What is a Nazirite, and what must he do?
שלשה מינין אסורין בנזיר, הטמאה והתגלחת והיוצא מן הגפן. וכל היוצא מן הגפן מצטרפין זה עם זה. ואינו חיב, עד שיאכל מן הענבים כזית. משנה ראשונה, עד שישתה רביעית יין. רבי עקיבא אומר: אפלו שרה פתו ביין ויש בה כדי לצרף כזית, חיב.
Three categories are prohibited to a nazir: coming into contact with ritual impurity, haircutting, and eating grape products. All grape products [e.g., grapes, seeds, skins] combine to comprise the minimum quantity [prohibited to the nazir]. He is not liable until he eats an olive-bulk of grape product. They used to teach, “until he drinks a revi’it of wine.” Rabbi Akiva says, “even if he soaked his bread in wine and it absorbed enough to add up to an olive-bulk, he is liable.”

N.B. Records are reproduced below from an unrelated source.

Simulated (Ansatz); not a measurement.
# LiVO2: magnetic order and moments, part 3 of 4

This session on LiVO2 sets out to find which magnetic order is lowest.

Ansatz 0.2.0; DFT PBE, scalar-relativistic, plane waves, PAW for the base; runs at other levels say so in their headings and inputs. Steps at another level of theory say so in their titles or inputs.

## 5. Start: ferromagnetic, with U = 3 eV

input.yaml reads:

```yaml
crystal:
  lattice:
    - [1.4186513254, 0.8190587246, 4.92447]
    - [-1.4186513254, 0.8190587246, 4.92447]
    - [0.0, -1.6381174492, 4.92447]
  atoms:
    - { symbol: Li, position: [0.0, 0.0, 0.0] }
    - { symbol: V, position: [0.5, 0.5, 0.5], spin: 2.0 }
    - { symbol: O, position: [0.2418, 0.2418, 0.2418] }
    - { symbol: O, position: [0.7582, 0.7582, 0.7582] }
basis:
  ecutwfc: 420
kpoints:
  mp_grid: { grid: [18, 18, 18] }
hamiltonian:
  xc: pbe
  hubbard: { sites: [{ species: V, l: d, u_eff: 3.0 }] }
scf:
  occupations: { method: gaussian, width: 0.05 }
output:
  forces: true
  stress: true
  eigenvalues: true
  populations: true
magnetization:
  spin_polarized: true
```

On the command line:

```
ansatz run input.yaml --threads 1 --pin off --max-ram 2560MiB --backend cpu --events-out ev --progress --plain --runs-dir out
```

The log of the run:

Chapter six of Numbers introduces a type of vow in which a person voluntarily takes stringent ritual restrictions upon him- or herself. What motivates such an oath? It could be a feeling of guilt, or a desire to attain greater sanctity. The Rabbis discouraged unnecessary oaths and saw the nazir as an extravagant and somewhat unstable person. Perhaps his oath to avoid all wine products stemmed from insecurity about his self-control. The most famous nazir, Samson, was indeed an unstable person. Our mishnah documents a progressively stricter interpretation of the law to the point that even grape seeds, as well as wine, were forbidden.
- What motivates someone to take on additional ritual burdens? Do these rituals have the same status as commandments?
- Is there a religious benefit to compulsive performance of unnecessary tasks, or does this reflect a flaw in the soul?